What is considered out of bounds for the God of War series? It's not violence, as players will decapitate and eviscerate enemies with gory, glorious detail. It's not sex, either, as God of War III continues the series' naughty mini-game tradition. It's the laughs.
"If we start laughing," God of War III director Stig Asmussen says of the game's hyper-violent, over-the-top mature content, "that's our best barometer that we've gone too far."
The man behind the PlayStation 3 exclusive action-adventure game says that those considerations, whether the developers have surpassed their own comfort levels with Kratos' on-screen violent behavior, were discussed "quite a bit" during development.

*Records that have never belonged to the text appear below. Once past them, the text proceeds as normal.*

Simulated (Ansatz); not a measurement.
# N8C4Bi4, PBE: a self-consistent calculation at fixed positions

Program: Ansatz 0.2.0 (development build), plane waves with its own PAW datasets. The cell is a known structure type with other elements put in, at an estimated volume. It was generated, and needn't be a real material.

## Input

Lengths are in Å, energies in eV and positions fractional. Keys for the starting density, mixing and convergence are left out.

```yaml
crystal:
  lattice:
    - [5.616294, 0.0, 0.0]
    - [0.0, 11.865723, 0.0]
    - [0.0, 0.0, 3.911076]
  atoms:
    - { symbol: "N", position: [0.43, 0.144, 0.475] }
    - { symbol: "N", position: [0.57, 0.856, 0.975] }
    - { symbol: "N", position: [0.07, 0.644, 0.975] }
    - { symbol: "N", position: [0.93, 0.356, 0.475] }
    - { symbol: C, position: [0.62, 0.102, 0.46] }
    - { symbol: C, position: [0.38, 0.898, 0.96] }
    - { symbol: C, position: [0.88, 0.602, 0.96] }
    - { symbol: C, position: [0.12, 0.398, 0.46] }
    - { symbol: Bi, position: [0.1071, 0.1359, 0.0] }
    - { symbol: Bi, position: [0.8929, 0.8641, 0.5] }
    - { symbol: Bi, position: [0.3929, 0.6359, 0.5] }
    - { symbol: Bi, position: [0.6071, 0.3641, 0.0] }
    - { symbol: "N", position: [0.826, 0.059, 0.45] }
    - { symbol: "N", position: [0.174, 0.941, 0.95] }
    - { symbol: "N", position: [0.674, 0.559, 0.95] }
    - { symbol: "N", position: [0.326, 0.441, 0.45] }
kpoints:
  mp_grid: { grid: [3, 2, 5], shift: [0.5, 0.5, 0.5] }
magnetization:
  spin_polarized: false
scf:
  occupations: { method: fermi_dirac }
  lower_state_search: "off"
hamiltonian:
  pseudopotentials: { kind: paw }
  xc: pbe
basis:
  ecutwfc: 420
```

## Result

Asmussen remembers one scene in particular, a violent moment inspired by the Gaspar Noé film Irréversible, infamous for its brutal $#@! scene and gruesome beating death of a man by fire extinguisher.
"I wanted something that intense and a lot of work went into getting this particular scene right," Asmussen recalls. "Finally, the team got it working and somebody pulled me out of a meeting, very excited, to look at it. It was brutal and I was like, 'That is so ****ing awesome.'" The God of War III lead wouldn't spoil the scene under discussion, but from what we've played, the level of violence is clearly beyond what previous games in the series aimed for.
"It was one of the things that we thought there was no way, the ESRB wouldn't let us do that, but they were fine with it," Asmussen said of the game's violence, which is "conceptually a lot grosser" than previous installments.
"I don't think we're being gratuitous," he argued. "We didn't end up shipping anything that I felt uncomfortable with."
As for the God of War series other hallmark, the relatively more tame sex-themed mini-games, Asmussen says the one in the final chapter of Kratos' current story line "wasn't done just to do it."
"There's a purpose behind and it feels pretty natural in the world," he says. "In the first God of War, it was kind of a tool designed to help tell you about a character you didn't know anything about. After the Hydra battle, it tells you a little bit about Kratos, that he's kind of this bad-ass."
"The idea in God of War III was to do something that was more integrated into the story and his past on Olympus," Asmussen explained, "bummed" that a recent rating of the game spoiled the nature of Kratos' sexual conquests.
So, what was cut from God of War III? Some of the gods, Asmussen says. The original version of the game's intro, the one that gives players a preview of Hades, Zeus and more, once featured "a bunch of gods flying around" Mt. Olympus, a moment that was just "too chaotic."
"We had a lot more that we wound up removing," he says, pulling out the Greek gods that just weren't working. And while Asmussen says he's interested in working on another God of War game, he "[doesn't] imagine that I'm going to start working on God of War IV any time soon."
At least there are some spare gods to go around if he does.